We sadly lost two legendary film and television directors in August: Herbie Wise passed away on 5 August, and Jack Gold on 9 August. Piers Haggard and Mary McMurray led the tributes to these two distinguished directors and the impressive body of work they left behind (ARTICLE).
After a short summer break the events schedule got back into full swing with a screening of the extraordinary Mad Max: Fury Road plus a Q&A with director George Miller. It most certainly wasn’t mediocre (VIDEO, LIVE-TWEETS). Director Hugo Blick and composer Martin Phipps joined us to discuss a creative partnership that has worked to such great effect on recent TV masterpieces The Honourable Woman and The Shadow Line (AUDIO, LIVE-TWEETS). We had a screening of Dartmoor Killing and spoke to director Peter Nicholson about the inspiring and unconventional means he used to get it funded and distributed (LIVE-TWEETS). We worked with the Royal Opera House to present a session on The Art of Directing at the Deloitte Ignite Festival. Directors David Yates, Thea Sharrock and Kasper Holten told what it’s like to direct in a number of different mediums. And we took members to post-production house Molinaire to Meet the Colourists.

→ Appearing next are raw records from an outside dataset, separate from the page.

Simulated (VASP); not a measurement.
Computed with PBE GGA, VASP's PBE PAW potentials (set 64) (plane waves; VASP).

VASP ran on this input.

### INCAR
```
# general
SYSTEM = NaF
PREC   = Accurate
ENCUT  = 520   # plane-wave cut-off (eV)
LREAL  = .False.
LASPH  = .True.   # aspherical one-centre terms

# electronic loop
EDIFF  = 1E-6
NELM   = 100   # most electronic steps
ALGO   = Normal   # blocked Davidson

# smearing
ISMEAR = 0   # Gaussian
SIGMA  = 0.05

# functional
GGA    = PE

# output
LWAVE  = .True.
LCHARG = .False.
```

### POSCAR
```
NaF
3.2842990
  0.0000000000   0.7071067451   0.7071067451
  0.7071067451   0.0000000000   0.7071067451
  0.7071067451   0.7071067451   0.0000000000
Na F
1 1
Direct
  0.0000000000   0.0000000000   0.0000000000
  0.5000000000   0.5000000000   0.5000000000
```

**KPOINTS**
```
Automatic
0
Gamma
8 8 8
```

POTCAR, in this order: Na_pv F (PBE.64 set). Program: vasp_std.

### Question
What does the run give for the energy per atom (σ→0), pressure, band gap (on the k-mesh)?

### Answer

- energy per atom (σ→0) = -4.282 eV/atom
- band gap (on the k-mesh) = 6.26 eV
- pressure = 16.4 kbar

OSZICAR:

The first results of our pay survey were released to members, giving a better picture than ever before of the realities of director pay. Don’t forget you can still submit a response and ensure that that picture gets even better. The Nations and Regions representatives you elected back in June held their first meetings, with events taking place in Manchester and Cardiff, and Bristol following in early October.
A great deal of debate followed our release of an article about the ubiquity of self-shooting. Stephen Lennhoff and another director who wished to remain anonymous, wrote about the limits of the practice in an article called ‘Self-shooting ourselves in the foot?’ (ARTICLE). Let us know what you think in the comments or on Facebook.
October housed the first ever Directors UK Conference, which gave members the chance to chance to shape the debate on the key issues affected your future as a director. A lot of important business was debated, such as our campaign aims regarding pay, working conditions and creative rights, career development and training. Members also got the chance to meet the Board and the Directors UK management team, as well as chat and enjoy some delicious food and drink. We produced a full report on everything that was discussed during the day (ARTICLE). In other governance news, five directors were co-opted to the Board to ensure that it fully represents the range, diversity and skills of our membership (ARTICLE). We also launched a new training scheme with ITV Studios that would give ten potential new multi-camera directors an insight into what goes into making Emmerdale and Coronation Street.
Our campaigning work continued as we announced that following lengthy negotiations we’d finally reached a new UK TV Rights Agreement with broadcasters and producers. The monumental new agreement guarantees us £32.7 million over the course of the deal - a 60% increase over the total paid to us under the previous 3-year agreement (ARTICLE). We also paid out over £1.7 million to members in further distribution payments this month.
In events, we hosted Swedish Film Institute CEO Anna Serner, who told us how Sweden had managed to achieve equal funding for men and women across all film productions. We ran another Meet the Commissioners event, this time with the people from BBC Films (AUDIO, LIVE-TWEETS). And we also had a Short Film Festival Strategy Seminar delivered by Encounters co-founder Kieran Argo (LIVE-TWEETS).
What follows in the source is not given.